At this time, World Gym plans to continue its contract with Rick Butera, Rondeau says.
A stone's throw away in a neighboring state from the Fuel Fitness headquarters is Peak Fitness, a growing chain in the Carolina region which had 14 clubs at the beginning of 2006. By the end of the year, Peak Fitness, run by Fitness Management Group Inc., Charlotte, NC, acquired 13 more clubs and opened seven others.
In July 2006, Peak Fitness bought eight Capital Fitness Spa Health Clubs, which had been operated by former Capital Fitness Chief Executive Officer Rick Quinn. In late 2005, Capital Fitness assessed a $25 “upfit” fee to its members who had already paid their monthly, annual or lifetime dues. In a letter to members, Capital Fitness explained that the fee would help pay higher electric bills and $1.5 million in club upgrades. With 40,000 members at the then-six Capital Fitness clubs, the $25 fee could have generated a cool$1 million. Quinn said members were not given enough notice about the added fee, and after several objections and complaints, Capital Fitness backed off on its additional fee.
“When we did this, we knew we were going to get questions and a bit of controversy,” Quinn told the Raleigh News & Observer in December 2005. “All we're trying to do is make sure we're here, that we're here long term.”
The Beyond Fitness clubs that Peak Fitness acquired in 2006 received much more criticism. Beyond Fitness, which changed its name to So Fit before the Peak Fitness takeover of its five clubs, was at the center of an investigation by the TV station ABC11 in the Raleigh/Durham, NC, area. The investigation found mold at one gym and broken equipment at each of the four gyms that ABC11 visited.

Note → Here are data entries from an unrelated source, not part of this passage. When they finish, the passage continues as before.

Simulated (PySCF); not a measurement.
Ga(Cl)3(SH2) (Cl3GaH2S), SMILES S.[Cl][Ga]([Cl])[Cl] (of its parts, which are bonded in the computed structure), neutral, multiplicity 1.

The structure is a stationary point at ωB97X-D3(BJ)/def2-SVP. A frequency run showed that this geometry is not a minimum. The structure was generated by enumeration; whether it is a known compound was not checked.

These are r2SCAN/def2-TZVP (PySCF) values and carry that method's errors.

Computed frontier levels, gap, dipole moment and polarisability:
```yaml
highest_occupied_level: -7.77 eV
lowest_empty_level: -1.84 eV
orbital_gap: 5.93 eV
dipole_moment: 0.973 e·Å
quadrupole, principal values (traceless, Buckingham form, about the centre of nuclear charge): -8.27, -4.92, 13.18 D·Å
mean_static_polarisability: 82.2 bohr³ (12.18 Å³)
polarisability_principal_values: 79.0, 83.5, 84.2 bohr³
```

ABC11 reporter Diane Wilson attempted to talk to Randall Rohm, the owner of the facilities at the time. With the camera rolling, Wilson approached Rohm in the parking lot of a Beyond Fitness, but he denied he was Rohm, instead saying that he was “Craig.” Later, the reporter says Rohm acknowledged that he was the man she spoke to in the parking lot. However, his lawyer and he later denied that again. Two former Beyond Fitness employees identified the man in the parking lot as Rohm, Wilson says.
In a statement to ABC11, Rohm said that several of the clubs had been painted, equipment had been updated and sanitary conditions were being improved.
“As you know, 70,000 members are not always neat and tidy,” Rohm said in the statement.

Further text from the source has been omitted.